28 March 2015 – Nigerians ascended a political mountain that had hitherto proved insurmountable in 55 years of independence and close to 2 decades of cumulative democratic experience. 15 million votes were enough to terminate an era dotted with unprecedented financial recklessness and unbridled corruption heralded by Goodluck Jonathan. Almost a year after that historic feat, Nigerians eagerly wait to have their first bite of the fruit of change in the form of the 2016 budget.
A country’s budget is its government’s voice and statement of intent on major aspects of public finance, including but not limited to, capital projects and social welfare. The peculiarity with Nigeria’s budgetary process is its overwhelming catalysis by preeminent political forces, including elected and appointed interests. The N6.07 trillion budget presented by President Buhari presented before a joint session of the National Assembly on December 22nd 2015 was premised on a crude oil benchmark price of $38/barrel and production estimate of 2.2 million bpd. A capital expenditure ratio of 30% is not exactly gratifying, but it’s a marked improvement on the paltry 12% of 2015.

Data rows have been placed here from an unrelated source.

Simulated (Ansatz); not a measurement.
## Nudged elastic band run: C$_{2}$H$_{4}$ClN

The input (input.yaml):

It seemed however, that as total budgetary allocations increased, so did the padding by economic marauders and corrupt government officials who want business to continue as usual. It didn’t take long for revelations to surface on the financial criminality that had been incorporated in the budget by unscrupulous elements in the different MDAs and their cohorts at the budget office. President Buhari, whose election campaign was built on the foundations of his personal integrity and anti-corruption toga, had to painfully admit to widespread irregularities in the budget. Yahaya Gusau, who had been appointed Director General of the Budget Office only 6 months earlier was fired and replaced by Tijjani Abdullahi.
The discomposure of well-meaning Nigerians over the possible continuation of the tradition of financial recklessness, even in the era of change, was further compounded by the less than stellar reputation of previous National Assembly Committees on Appropriation. The men charged with the crucial task of scrutinizing the budgets in previous administrations had perfected the art of forming unwholesome alliances with the benefactors of corruption to the detriment of the nation’s development and the people’s welfare. In 2005, President Olusegun Obasanjo had to dismiss the Minister of Education, Professor Fabian Osuji, for bribing the Senate Committee on Appropriations with N55 million to have his ministry’s budget increased. The Vice Chancellor of the Federal University of Technology Owerri, Professor Jude Njoku, was also removed for a similar offence. With each budget came a different appropriations committee bribery scandal, each one of them a hit, back to back.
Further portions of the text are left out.